This is one of my favorite ways to eat carrots.  Usually when I make this salad, I eat way too much and start to turn slightly orange. If, unlike me, you have some self control and eat an normal portion, you’ll simply start to glow from the inside out.

This is bright, fresh, and simple.  You can steam the carrots, or roast them.  You can eat it hot or cold.  You can throw in some parsley, or leftover cilantro.

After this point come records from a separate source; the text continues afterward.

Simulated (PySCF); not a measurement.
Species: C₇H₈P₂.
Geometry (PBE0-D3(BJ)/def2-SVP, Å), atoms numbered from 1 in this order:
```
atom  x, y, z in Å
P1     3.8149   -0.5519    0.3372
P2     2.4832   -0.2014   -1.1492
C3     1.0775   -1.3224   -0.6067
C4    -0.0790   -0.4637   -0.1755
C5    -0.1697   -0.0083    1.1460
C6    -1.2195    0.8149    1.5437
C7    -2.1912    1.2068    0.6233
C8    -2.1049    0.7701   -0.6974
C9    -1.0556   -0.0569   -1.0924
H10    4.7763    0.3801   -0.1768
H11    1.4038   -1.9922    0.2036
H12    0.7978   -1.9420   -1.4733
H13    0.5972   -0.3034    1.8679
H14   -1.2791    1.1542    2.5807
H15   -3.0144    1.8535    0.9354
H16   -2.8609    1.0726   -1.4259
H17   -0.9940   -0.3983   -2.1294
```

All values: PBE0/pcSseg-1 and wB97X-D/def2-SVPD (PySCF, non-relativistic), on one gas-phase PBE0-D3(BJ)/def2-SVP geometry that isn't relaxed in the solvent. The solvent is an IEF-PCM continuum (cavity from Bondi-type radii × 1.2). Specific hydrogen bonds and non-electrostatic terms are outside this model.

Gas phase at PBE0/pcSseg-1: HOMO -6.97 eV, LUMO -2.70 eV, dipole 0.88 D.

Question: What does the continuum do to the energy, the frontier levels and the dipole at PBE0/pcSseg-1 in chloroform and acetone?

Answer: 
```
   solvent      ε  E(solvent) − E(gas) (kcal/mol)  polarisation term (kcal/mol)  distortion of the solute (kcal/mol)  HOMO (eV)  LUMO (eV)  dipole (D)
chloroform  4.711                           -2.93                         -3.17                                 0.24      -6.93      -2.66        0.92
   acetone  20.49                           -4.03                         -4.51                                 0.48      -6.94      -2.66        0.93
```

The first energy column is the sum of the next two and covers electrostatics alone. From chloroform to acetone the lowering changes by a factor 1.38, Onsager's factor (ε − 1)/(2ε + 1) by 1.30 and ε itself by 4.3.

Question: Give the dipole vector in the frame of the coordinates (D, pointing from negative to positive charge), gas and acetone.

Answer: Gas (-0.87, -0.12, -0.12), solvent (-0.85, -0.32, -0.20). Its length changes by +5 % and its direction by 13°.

It’s a colorful, low maintenance, ready-when-you-are recipe.  It makes the perfect as a side salad, or light supper (just add a can of chickpeas).

Love and Carrots,

Amanda Signature

Carrot Salad with Parsley and Pomegranate
  • 2 lbs. carrots, chopped
  • 1/4 cup extra virgin olive oil, plus extra for drizzling
  • 1 cup Quick Pickled Red Onion
  • 1 cup parsley, chopped
  • 3/4 cup pomegranate arils
  • sea salt and pepper, to taste
  1. Preheat oven to 400 degrees.
  2. Toss the carrots with olive oil, salt and pepper. Roast for 20-25 minutes, until tender and cooked through.
  3. Toss the carrots with the onion, parsley, and pomegranate.
  4. Season to taste. If it needs a bit more tang, use some of the pickled red onion brine. If it needs a little more richness, drizzle over some extra virgin olive oil.

Notes

For Paleo or Specific Carbohydrate Diets, leave the sugar out of the Quick Pickled Red Onions.